Tuesday, February 18, 2014

Lok Sabha TV Unplugged: Is This Rahul's Telangana Power?

By Kajol Singh | INNLIVE

Lok Sabha television may project itself as a cultural star among the myriad television channels available but its essential and real purpose is to telecast the proceedings in the Lok Sabha. It is to air the proceedings of the House of the People to see how their elected representatives function at work. 

However, in a decision that is being blamed on Speaker Meira Kumar, the broadcast of proceedings in the Lower House of Parliament was stopped after 3 pm today so that the government could debate the Telangana Bill without the outside world seeing what was happening inside in real time. Protests over Telangana have continued through multiple sessions of Parliament. 
They have been unsavoury, and perhaps some of the worst in the history of Parliament, with one Member of Parliament, expelled Congress MP L Rajagopal even resorting to the use of pepper spray in order to stall proceedings when the bill was initially tabled.

The telecast of the proceedings was presumably stopped under the presumption that if it was not telecast either protesting MPs wouldn't resort to the same level of drama or that it would be believed that the protests weren't as bad as portrayed. Unfortunately, neither is true. 

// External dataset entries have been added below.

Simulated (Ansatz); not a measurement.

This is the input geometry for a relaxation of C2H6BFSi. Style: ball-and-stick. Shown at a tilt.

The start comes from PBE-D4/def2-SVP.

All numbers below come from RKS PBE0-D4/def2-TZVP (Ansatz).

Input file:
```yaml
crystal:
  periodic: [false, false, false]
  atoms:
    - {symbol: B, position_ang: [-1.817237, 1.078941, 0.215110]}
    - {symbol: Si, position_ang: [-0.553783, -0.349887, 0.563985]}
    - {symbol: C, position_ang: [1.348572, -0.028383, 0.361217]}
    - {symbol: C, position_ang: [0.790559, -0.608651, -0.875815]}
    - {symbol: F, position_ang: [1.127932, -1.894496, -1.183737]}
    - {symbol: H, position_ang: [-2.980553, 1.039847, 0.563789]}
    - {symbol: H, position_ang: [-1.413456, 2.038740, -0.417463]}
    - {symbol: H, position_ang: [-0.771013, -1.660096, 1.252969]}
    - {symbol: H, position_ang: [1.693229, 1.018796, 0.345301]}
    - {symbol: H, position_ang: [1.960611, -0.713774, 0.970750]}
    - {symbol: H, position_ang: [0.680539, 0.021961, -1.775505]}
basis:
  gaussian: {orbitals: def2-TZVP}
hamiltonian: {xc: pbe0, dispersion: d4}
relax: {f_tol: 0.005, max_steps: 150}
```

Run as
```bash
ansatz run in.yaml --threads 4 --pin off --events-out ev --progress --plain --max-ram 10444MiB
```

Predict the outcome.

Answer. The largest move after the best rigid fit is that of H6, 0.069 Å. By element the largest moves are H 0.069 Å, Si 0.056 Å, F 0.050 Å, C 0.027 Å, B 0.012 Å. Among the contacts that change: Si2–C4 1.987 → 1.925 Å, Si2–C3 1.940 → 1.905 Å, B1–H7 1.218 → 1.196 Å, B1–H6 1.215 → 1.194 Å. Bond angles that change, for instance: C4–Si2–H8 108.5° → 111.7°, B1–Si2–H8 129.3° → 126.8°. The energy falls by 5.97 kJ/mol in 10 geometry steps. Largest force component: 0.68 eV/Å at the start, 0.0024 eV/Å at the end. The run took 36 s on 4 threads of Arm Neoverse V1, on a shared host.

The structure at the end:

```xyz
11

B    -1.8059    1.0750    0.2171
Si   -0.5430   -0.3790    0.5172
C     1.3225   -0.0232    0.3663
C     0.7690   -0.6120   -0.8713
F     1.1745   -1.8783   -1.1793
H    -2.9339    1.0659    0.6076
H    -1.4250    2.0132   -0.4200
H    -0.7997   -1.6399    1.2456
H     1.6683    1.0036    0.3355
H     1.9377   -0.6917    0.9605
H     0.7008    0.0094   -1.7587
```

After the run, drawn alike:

The protests were on in the well of the house, and one TDP MP even stepped out to call the decision to stop the telecast a "murder of democracy" given there were allegedly "50 MPs protesting in the well of the house". We had decried the decision by the government to table the bill amidst bedlam in the house where we noted : Apparently, the UPA believes that its electoral mandate from 2009 permits it to introduce and pass a law in Parliament regardless of whether the bill is properly debated, vetted, amended to perfection and whether it at the very least has the consensus of its own cabinet members. 

If that day was about using subterfuge for tabling the legislation, today has been about ensuring that people of the nation wouldn't know how laws are passed in the country, and fooling them into believing there is a consensus on a legislation that is still very strongly contested. If the Congress does believe it has the support to pass the bill it should have the gumption to do it despite the protest and as per procedure. 

Finally the bill was passed with a voice vote amidst the din of protesting MPs. All 62 amendments were passed with no division of votes or voting on any of them except a voice vote. This is perhaps the only legislation that has been passed in this manner since Lok Sabha television began broadcasting, and if meekly accepted, it only sets a terrible precedent that can be emulated by future governments with disastrous consequences for lawmaking. 

The Congress Vice President Rahul Gandhi may talk of empowering people and giving them the Right to Information to know what happened beyond closed doors. It's a pity that he's hoping for a decision taken behind closed doors to ensure that he stands a chance to come to power again.